I stopped being the 'Old D&D Gamer' within a year of getting into the hobby. And that was when I was 14, over a quarter-century ago. Straight-up dungeon romps haven't been a regular staple of my game since. They're still fun and all, but I'd never go back to a pure diet of them.
 

Rodrigo Istalindir said:
I stopped being the 'Old D&D Gamer' within a year of getting into the hobby. And that was when I was 14, over a quarter-century ago. Straight-up dungeon romps haven't been a regular staple of my game since. They're still fun and all, but I'd never go back to a pure diet of them.

I've got to agree with Rodrigo here. It's been a while since I DMed an 'Old Style' game by your definition (although I do still play in one). Really, if the game's just about going in, killing monsters and taking their stuff (along with, perhaps, a little min/maxing, etc), divorced from any interesting pc-pc or pc-npc interaction, than D&D really doesn't have much to differentiate itself from Diablo II. The computer knows the rules a lot better (and enforces them a lot better) than any DM. If it's just mechanical butt-kicking, the human DM isn't really necessary. :\

A setting that's rich with social interactions (as well as combat) and allows the characters to craft a story with me is something that I think will never be matched by any other form of gaming. No computer game will ever allow the amount of freedom in shaping the story that a good DM does. Not to mention that good roleplaying with friends is an experience that lends itself to face-to-face play.

I realize that different folks have different style, but personally, I'd be disappointed to see 4th head back to a more 'hack-and-slash' default (not that it would change how games in my house are played, of course :)). I quit WoW because I was bored of just killing monsters and taking their stuff.
 

I don't see it as Old Gamer vs New Gamer.

It is more about the detail level.

What is a more sellable product - one in which there is minimal detail and it is up to the DM to create or flesh out what elements he wants (old Greyhawk as a case in point)?

Or one in which there is degree of detail that the DM can modify or ignore at his whim?

I don't know the marketing answer to that but I prefer the latter. I want a certain level of detail that I either use, ignore, modify or use as inspiration for my own creativity for plot and story.

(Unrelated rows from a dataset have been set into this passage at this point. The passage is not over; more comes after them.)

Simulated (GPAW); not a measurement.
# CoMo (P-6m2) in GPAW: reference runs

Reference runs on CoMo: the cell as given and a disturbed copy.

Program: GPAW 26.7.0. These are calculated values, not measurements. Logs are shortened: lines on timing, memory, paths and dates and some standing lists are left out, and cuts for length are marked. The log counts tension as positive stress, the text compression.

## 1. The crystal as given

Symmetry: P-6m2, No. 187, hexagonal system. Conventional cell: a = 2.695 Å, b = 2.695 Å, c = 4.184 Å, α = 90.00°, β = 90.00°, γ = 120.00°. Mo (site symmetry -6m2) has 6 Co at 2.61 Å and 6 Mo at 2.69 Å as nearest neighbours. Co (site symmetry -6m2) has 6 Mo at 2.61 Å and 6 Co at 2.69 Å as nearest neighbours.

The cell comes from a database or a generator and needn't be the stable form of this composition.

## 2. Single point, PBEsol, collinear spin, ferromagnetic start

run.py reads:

My view from the cheap seats is that WOTC's new default setting is going the minimal detail , create what you want the setting to be for your group route.

Which is fine. Great for the homebrewers and those who have the time and desire to make the setting what they want.

Just not for me. I prefer settings with detail which I can ignore or use or modify as I like.

To each his own...
 

I think that targeting Mearls' silent majority of gamers is a good thing. Like anything else, I'm going to wait to see what the new setting is like before I decide if that's what WotC's doing here. Although it looks like it!
 

The difference is only in how a D&D game setting is presented in the rules AS A DEFAULT. The "points of light" mindset applies to game setting EXAMPLES. Unless I'm greatly misunderstanding things, it has nothing to suggest, no impact upon ACTUAL settings. Eberron and FR won't change their flavor. New settings being released are actually UNLIKELY to conform to a "points of light" approach.

I would suggest that the reasons for the "points of light" approach for examples is that it frees them from infringing on the VERY setting-specific impacts of political/social dynamics. I wouldn't read any more into it than that.
 


I like the OP's setup, although I think he's right to say it describes trends, not gamers.

For example, I take deep delight in doing both: making the OG rules, as silly and unrealistic as they are, make sense. This is largely a question of "why" -- "Why" is the dungeon there; "why" do the monsters guard treasure; etc.

So, I see the Points of Light setting as, honestly, a step forward. Greyhawk felt ad-hoc and odd. A lot of it just didn't make sense. And while a lot of intellectual properties benefit from an iterative and incremental approach, Greyhawk never really seemed to hang together.

Points of Light is a setting that tells us, politically and socially, "why" bands of adventurers are not a silly fourth-wall-breaking phenomenon. Which is the most important thing a setting can do.
 

I actually think that with the new implied setting there's even more potential to put the heroes up front and in the center, not just as the individuals making a difference in a world of darkness and isolation, but as fully-fledged characters with their own flaws, hopes, dreams, and connections with each other. You could easily graft the Heroic Archetypes rules from Bad Axe Games (adapted for the True20 companion) to this setting, because it really is all about the Hero, his Mentor, the Maiden, the Shadow, the Trickster, etc etc.

Dragonlance, when it first started, was very much a "points of light" campaign setting. I like to describe it as a post-apocalyptic western. A band of heroes from a backwater town return after years trying to find hope, and get caught up in the battle to drive back the darkness. Ruins, isolation, the return of what was lost, etc. Great stuff. Very D&D, and by the sounds of it, very 4E.